The hardest part of AI adoption isn’t the technology. It’s the fear.

Leaders keep making the same mistake: They announce sweeping changes, warn that AI will transform everything, then expect urgency alone to drive adaptation. It backfires. Instead of motivation, you get resistance, quiet panic and disengagement.

The numbers back this up. According to Stanford University’s Artificial Intelligence Index Report, Seventy-eight percent of organizations now use AI in at least one business function—up from 55 percent a year ago. But only 27% have achieved adoption across their entire organization. The human element remains the barrier.

There’s a better path. Success requires three commitments:

  • help teams navigate complexity without fear;
  • protect human agency with effective guardrails; and
  • reskill workers by redesigning work itself.

This isn’t about moving faster to beat competitors, but about preparing people to thrive when transformation hits. Employees flourish when they’re equipped to face change with confidence, not just told it’s coming.

See also: What does HR need to fulfill its new role as ‘strategic architect of wellbeing’?

Helping teams navigate complexity in AI adoption

Dr. Darnell Billups
Co-author Dr. Darnell Billups

The toughest challenge in AI adoption is rarely technical; it’s the human response to uncertainty. Sweeping declarations like “AI will replace jobs” or “We won’t hire if AI can do the work” are meant to spark urgency. Instead, they breed resistance, fear and anxiety. The human impact is measurable: Sixty-five percent of workers are optimistic about having AI-powered co-workers, but nearly half of employees in advanced AI workplaces worry about their job security.

Effective HR teams reframe change as growth. They translate strategy into opportunities and build the muscle memory of adaptation by preparing both leaders and teams for ongoing change. True adaptation goes beyond traditional leadership development—the most successful organizations invest in team, leader and agent development together. Train-the-trainer methods equip managers and co-workers to coach others through uncertainty, making adoption less daunting and more actionable. When companies use AI well, employees save nearly an hour each day. That time gets redirected toward creative problem-solving and strategic thinking.

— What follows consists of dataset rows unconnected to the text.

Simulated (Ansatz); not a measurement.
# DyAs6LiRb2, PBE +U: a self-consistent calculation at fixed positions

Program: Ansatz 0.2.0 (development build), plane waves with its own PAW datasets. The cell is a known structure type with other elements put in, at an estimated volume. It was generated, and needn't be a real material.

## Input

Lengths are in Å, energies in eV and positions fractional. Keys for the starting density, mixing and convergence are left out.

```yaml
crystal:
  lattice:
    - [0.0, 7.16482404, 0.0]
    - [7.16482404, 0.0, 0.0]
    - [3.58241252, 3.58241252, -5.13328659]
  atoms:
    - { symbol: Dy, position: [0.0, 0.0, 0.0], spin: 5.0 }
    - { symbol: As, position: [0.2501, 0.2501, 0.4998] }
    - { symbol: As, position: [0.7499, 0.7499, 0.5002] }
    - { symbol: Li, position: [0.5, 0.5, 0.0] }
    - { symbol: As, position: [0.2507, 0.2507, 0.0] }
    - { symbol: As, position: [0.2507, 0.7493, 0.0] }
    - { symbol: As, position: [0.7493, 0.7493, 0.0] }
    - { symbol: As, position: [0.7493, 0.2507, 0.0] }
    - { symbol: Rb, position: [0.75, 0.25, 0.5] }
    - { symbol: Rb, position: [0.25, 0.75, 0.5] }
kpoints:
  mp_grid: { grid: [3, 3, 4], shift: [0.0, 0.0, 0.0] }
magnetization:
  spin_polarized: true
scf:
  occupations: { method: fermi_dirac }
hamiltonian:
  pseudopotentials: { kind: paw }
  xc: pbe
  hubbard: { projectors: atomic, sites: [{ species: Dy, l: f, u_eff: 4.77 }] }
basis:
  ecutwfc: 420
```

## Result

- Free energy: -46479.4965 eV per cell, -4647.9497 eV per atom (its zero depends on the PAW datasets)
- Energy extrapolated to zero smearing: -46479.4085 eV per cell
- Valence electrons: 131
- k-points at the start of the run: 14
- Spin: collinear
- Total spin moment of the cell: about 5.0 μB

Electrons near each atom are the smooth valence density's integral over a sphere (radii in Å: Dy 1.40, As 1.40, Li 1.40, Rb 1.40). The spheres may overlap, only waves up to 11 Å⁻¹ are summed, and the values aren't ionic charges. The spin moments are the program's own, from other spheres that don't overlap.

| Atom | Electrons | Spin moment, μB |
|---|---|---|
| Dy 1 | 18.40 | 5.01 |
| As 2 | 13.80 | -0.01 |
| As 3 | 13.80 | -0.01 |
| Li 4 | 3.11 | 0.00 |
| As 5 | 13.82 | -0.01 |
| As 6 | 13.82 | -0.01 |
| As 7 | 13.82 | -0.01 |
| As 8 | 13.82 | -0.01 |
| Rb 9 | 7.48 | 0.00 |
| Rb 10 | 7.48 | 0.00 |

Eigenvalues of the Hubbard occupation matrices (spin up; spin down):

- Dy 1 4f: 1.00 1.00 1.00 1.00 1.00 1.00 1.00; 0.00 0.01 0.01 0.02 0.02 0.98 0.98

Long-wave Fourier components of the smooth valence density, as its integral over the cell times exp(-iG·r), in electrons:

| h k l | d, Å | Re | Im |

Consider how this plays out in manufacturing. AI and computer vision already flag quality defects, shipping mismatches and ergonomic risks. When line managers understand these tools and are equipped to explain them, employees see that freed-up cognitive load—no longer scanning every part—isn’t a threat to expertise but a chance to focus on process improvement.

Contrast two scenarios. In one, executives announce an initiative, HR sends out a policy document and employees are left to interpret the impact. Fear fills the vacuum. In the other, HR works with teams to identify tedious tasks AI can reduce, coaches managers on redistributing time toward higher-value activities and shows employees early wins that support their growth. One path fuels disengagement; the other builds trust and momentum.

Guardrails: Protecting human agency

Dr. Manasseh A. Abijah
Co-author Dr. Manasseh A. Abijah

Guardrails keep AI adoption anchored in accountability. They clarify when human judgment must take precedence and how technology should support, not substitute, decision-making. Review checkpoints, shared decision rights, clear decision boundaries—these processes ensure AI remains a tool for better outcomes, not an unchecked driver of change.

Cultural guardrails matter just as much. Regular in-person collaboration. Device-free discussions. Intentional space for creativity. These everyday norms keep people connected and reinforce that AI should augment relationships, not replace them.

At the team level, guardrails reduce what some call “work slop”—AI-generated output that lacks depth and precision. Employees need both the authority and the encouragement to override AI when context and judgment matter most. Teams should establish when AI can assist and when human insight is non-negotiable. This keeps employees as decision-makers and stewards of quality rather than passive recipients of automated output.

Reskilling workers for better roles while undergoing AI adoption

Reskilling isn’t about replacing people with machines. It’s about letting machines do the tedious stuff—the data entry, the compliance checks, the repetitive scanning—so people can focus on the work that actually requires judgment. Less time buried in administrative tasks means better decisions and more strategic thinking.

The real opportunity is redesigning work at the task level, not the job level. Break roles into collections of tasks, then assign responsibilities to humans, AI or collaborative arrangements that blend both. Compliance checks and document review? Well-suited for AI. Negotiation, empathy, strategic oversight? Distinctly human. The most innovative outcomes emerge from hybrid approaches where AI generates possibilities and humans apply context and judgment to select the best path.

AI can also help organizations visualize role dependencies and simulate new structures. The result isn’t a loss of jobs but an improvement in their quality. Work gets redesigned to combine human strengths with machine efficiency in ways that elevate overall performance.

Moving fast doesn’t work if human judgment is pushed aside

AI adoption isn’t a race (even though it may feel that way). Moving fast doesn’t matter if you’re building systems that push human judgment aside instead of supporting it. The companies that get this right are the ones making sure their people can actually handle the change—not just throwing new tools at them and hoping it works out.

HR leaders have a choice here. You can help teams navigate the uncertainty, set up guardrails that keep humans in control and rebuild work around what people do best. Or you can watch from the sidelines. AI will transform work either way. The only question is whether your people will be ready.